Author Mike Phoenix has written a history of the comic book industry in St. Louis titled "Comics' Second City: The Gateway History of the American Comic Book." He says St. Louis is second only to New York City for comics.
photo by Diana Linsley (click for larger version)
September 06, 2013Comic book conventions like the one coming to St. Louis on Sept. 21 get Mike Phoenix all excited. That's because this Crestwood fellow wrote the book on comic books.
Phoenix's book, "Comics' Second City: The Gateway History of the American Comic Book," sings the praises of St. Louis for being one of the nation's premiere comic capitals.

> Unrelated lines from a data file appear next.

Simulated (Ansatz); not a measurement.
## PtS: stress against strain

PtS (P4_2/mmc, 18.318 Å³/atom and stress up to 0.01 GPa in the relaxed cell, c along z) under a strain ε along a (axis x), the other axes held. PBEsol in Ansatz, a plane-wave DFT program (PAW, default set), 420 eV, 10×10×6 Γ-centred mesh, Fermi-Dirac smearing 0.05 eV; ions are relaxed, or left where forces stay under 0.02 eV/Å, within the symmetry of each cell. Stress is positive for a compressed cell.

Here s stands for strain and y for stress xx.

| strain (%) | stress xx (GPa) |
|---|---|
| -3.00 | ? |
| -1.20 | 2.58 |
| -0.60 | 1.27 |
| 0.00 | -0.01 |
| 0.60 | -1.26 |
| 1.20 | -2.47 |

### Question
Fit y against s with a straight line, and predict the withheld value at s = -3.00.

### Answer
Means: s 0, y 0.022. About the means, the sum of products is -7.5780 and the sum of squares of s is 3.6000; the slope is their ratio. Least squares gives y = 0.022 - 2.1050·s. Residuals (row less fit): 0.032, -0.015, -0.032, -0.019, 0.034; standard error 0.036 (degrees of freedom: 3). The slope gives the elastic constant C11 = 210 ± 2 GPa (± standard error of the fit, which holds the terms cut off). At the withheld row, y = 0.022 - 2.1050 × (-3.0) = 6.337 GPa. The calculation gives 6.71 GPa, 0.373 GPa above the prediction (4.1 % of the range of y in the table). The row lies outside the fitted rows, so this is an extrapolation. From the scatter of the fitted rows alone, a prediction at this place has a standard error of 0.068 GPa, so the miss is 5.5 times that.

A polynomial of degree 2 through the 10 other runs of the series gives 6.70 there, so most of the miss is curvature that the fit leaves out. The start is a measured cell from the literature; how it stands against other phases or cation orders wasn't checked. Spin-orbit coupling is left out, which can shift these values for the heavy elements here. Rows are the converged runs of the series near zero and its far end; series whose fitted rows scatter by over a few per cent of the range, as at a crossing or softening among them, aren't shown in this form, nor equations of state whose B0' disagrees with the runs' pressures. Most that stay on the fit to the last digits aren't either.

"Our local history with comics may be the reason conventions have been doing so well here," said Phoenix. "We had 30,000 people at a convention in St. Louis in March on a weekend with a record snowfall. They kept coming despite the weather."
In his book, Phoenix describes St. Louis as second only to New York City for comics. Among the reasons that St. Louis has been a comic book mecca: Joseph Pulitzer and his newspaper funny pages; the rise of World Color Printing; and, a mind-boggling bunch of talent for creating comic characters here in St. Louis.
"Comic books are the descendants of the American newspaper comic strip, and Pulitzer of St. Louis built his newspaper circulations, in part, with his funny pages," explained Phoenix. "Comic books can trace their lineage directly to comic strips."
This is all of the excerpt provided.